Therefore, the maximum nominal value of shares or rights to subscribe for, or
convert any security into, shares which may be allotted or granted under
resolution 10 is £703,084.
Resolution 10 complies with guidance issued by the Association of British
Insurers (ABI).
The authority granted by resolution 10 will expire on 31 August 2013 or, if
earlier, the conclusion of the next Annual General Meeting of the company. The
directors have no present intention to make use of this authority. However, if
they do exercise the authority, the directors intend to follow emerging best
practice as regards its use as recommended by the ABI.
Disapplication of pre-emption rights (Resolution 11)
A special resolution will be proposed at the Annual General Meeting in
respect of the disapplication of pre-emption rights.
Shares allotted for cash must normally first be offered to shareholders in
proportion to their existing shareholdings. The directors will, at the
forthcoming Annual General Meeting seek power to allot equity securities (as
defined by section 560 of the Companies Act 2006) or sell treasury shares for
cash as if the pre-emption rights contained in Section 561 of the Companies Act
2006 did not apply:
(a) in relation to pre-emptive offers and offers to holders of other equity
securities if required by the rights of those securities or as the directors
otherwise consider necessary, up to a maximum nominal amount of £351,542 which
represents approximately 33.3 per cent. of the ordinary share capital of the
company in issue (excluding treasury shares) and, in relation to rights issues
only, up to a maximum additional amount of £351,542 which represents
approximately 33.3 per cent. of the ordinary share capital of the company in
issue (excluding treasury shares), in each case as at 17 April 2012 (being the
last practicable date prior to the publication of this Directors’ Report); and
(b) in any other case, up to a maximum nominal amount of £105,568 which
represents approximately 10 per cent. of the ordinary share capital of the
company in issue (excluding treasury shares) as at 17 April 2012 (being the last
practicable date prior to the publication of this Directors’ Report).
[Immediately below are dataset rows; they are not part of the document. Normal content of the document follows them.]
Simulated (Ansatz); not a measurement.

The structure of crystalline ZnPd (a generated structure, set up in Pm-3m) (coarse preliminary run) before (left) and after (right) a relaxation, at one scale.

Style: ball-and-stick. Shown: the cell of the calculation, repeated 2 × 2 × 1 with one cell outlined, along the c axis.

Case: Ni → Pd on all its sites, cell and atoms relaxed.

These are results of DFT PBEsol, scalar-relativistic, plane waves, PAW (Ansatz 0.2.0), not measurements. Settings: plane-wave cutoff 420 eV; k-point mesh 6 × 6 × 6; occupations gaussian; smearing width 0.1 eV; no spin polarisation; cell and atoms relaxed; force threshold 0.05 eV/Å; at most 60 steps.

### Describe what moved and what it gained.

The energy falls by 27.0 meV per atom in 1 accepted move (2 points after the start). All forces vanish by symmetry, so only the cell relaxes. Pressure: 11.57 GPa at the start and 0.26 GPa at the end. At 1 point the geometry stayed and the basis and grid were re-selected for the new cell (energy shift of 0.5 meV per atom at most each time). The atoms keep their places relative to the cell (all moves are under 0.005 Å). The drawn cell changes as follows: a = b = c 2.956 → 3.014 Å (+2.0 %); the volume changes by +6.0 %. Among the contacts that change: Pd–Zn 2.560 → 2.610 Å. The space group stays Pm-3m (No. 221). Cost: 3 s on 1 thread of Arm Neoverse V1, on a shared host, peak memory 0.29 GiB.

In compliance with the guidelines issued by the Pre-emption Group, the
directors, will ensure that, other than in relation to a rights issue, no more
than 7.5% of the issued ordinary shares (excluding treasury shares) will be
allotted for cash on a non pre-emptive basis over a rolling three year period
unless shareholders have been notified and consulted in advance.
The power in resolution 11 will expire when the authority given by resolution 10
is revoked or expires.
Notice of General Meetings (Resolution 12)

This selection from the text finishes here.